Eight employees in direct contact with the work area will have lifetime health checks. As a result of our report this week, the city is launching an internal investigation into the problem. This, after ABIA twice told KXAN “no workers” came forward with concerns about asbestos, and then changed its story, acknowledging two workers did come forward, worried about their health and safety.

After that switch and repeated requests to speak with airport management directly involved in the incident were turned down, KXAN reached out to every council member’s office and Mayor Steve Adler. Usually they speak for themselves because they’re elected officials and answer directly to the public, not the city manager. But here’s why this situation was different.

KXAN obtained a copy of the email where the interim city manager asked the mayor and council member to send media to the official city spokesperson because, “From our understanding, some of the questions being posed to you are legal in nature….”

If someone in the exposure incident at the airport violated the state’s asbestos rules, it could mean a $10,000 fine per day and two years jail time.

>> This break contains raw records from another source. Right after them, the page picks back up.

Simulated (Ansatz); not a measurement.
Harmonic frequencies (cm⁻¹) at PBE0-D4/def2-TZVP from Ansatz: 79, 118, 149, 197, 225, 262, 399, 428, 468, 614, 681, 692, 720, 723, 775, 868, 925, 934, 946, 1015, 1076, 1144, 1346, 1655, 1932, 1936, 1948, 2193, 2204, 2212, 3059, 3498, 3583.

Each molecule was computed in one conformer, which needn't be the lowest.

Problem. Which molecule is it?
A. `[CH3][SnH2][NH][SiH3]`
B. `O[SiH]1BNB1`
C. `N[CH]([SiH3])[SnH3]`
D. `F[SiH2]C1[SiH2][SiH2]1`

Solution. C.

On Thursday, Ann Kitchen became the first city council member to respond to our investigation.

‘The city’s priority is people’s safety. I mean, bottom line. That’s it. And so our staff, our city manager, this is a top priority for her. To find out what happened, to make sure that workers are safe, and to make sure that it doesn’t happen again,” Kitchen said. “I’m confident that our city manager’s office and our staff will get to the bottom of this. And of course I’ve asked them to report to us, as have other council members.”

KXAN also reached out to the Austin Airport Advisory Commission for a response.

Our investigation began when a whistle-blower who worked at the maintenance facility, separate from the airport terminal, reached out, feeling as if management ignored concerns about asbestos. The city says it would never intentionally put workers at risk. It also admits, when workers came forward, management referred to a building survey more than a decade old that showed no asbestos in the work area.

Experts tell us old reports often miss this potentially dangerous material and a new survey should be done at the beginning of any construction project.

Keep in mind, tests showed no asbestos in the air. When asbestos is breathed in over long periods, it can cause health problems. That said, the test was done six months after construction began, during which time workers were exposed to the material.